On May 28, 2013, the Colorado Supreme Court issued an extremely consequential decision upholding Colorado’s education funding system in the case of State v. Lobato. The Lobato case arose because a number of students brought an action for declaratory and injunctive relief against the state claiming that the state’s current school finance system failed to provide sufficient funding resulting in an inadequate education and that the inadequacy violated the Colorado Constitution’s requirement that the state provide a “thorough and uniform system of [free] public education.” In addition, the plaintiffs claimed that the local district’s lack of resources, coupled with the state’s constitutionally deficient funding, impaired the local districts’ ability to exert meaningful control over instruction, resulting in a violation the Local Control Clause of the state constitution.

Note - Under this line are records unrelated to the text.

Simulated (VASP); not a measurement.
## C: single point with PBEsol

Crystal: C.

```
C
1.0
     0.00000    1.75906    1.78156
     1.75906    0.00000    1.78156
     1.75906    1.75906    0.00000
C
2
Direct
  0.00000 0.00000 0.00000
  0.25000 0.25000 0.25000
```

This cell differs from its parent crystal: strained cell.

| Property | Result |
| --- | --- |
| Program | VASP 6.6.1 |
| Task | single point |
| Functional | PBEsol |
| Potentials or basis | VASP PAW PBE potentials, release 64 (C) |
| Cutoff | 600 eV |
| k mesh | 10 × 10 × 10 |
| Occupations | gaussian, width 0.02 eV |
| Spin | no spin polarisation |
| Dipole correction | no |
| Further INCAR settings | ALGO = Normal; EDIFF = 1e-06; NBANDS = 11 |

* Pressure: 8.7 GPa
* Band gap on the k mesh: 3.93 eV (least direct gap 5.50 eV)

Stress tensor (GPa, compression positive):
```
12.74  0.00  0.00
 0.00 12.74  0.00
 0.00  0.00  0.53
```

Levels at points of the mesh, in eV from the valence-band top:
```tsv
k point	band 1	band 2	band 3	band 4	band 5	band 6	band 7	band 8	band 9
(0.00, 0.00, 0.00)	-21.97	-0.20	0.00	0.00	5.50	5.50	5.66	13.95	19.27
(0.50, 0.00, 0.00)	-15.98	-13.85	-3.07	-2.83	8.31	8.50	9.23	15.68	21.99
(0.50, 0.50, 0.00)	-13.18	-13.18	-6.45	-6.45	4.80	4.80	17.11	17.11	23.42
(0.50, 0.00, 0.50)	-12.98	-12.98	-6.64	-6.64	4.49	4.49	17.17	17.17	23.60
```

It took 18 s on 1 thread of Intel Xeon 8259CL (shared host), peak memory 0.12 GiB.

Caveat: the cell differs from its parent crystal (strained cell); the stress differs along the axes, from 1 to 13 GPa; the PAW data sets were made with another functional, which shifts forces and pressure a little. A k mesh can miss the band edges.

Lobato presented evidence at trial suggesting that the state had to supplement school funding with up to $4 billion (in addition to the then $3.5 billion in school funding) to correct the deficiency. After some procedural activity, the trial court ruled in favor of Lobato. The Colorado Supreme Court reversed the trial court, upholding the financing system. If the Colorado Supreme Court had ruled against the state and found the school finance system unconstitutional, it could have possibly placed an oversight of the school finance system in the courts of Colorado for years to come, perhaps demanding almost the entire budget for the state of Colorado for a period of time or requiring a tax increase to finance the court-ordered funding mandate.
The Lobato case is just one of many such suits filed across the country in which state Supreme Courts have been asked to decide whether their states’ funding of the educational systems were unconstitutional. In Lobato, however, the Colorado Supreme Court reversed this trend of finding educational financing systems unconstitutional and found that Colorado’s school finance system was rationally related to the requirement in the Colorado State Constitution that the state must provide “a thorough and uniform system of public education” to its children.
To reach its conclusion, the court first held that “a ‘thorough and uniform’ system of public education is of a quality marked by completeness, is comprehensive, and is consistent across the state.” Importantly, the court noted that this requirement is “the constitutional floor upon which the General Assembly must build its education policy.” The court then applied this definition to the current funding system and held that the single statutory framework that calculates every district’s total program funding applies uniformly to all of Colorado’s school districts and is complete and comprehensive. Thus, this funding system is consistent and meets the rational basis test.
In reaching this decision, the court stated, “While we sympathize with the plaintiffs and recognize that the public school financing system might not provide the optimal amount of money to the public schools, the statutory public school financing system itself is constitutional.” In fact, the court went out of its way to note that the current system “might not be ideal policy, [but] this court’s task is not to determine” whether there are better ways to fund schools but is to “say what the law is.” The court should not, it said, “unduly [infringe] upon the policy-making power of the General Assembly.”
Because the court had earlier ruled this issue was justiciable (i.e., the courts do get to rule on whether the funding system meets the constitutional mandate), we can expect further lawsuits that try to produce sufficient evidence to prove that the test promulgated by the court is not met (in Colorado to prove a legislative enactment unconstitutional, a plaintiff must do so beyond a reasonable doubt). For the time being, however, deciding how to fund Colorado’s educational system remains in the hands of the General Assembly.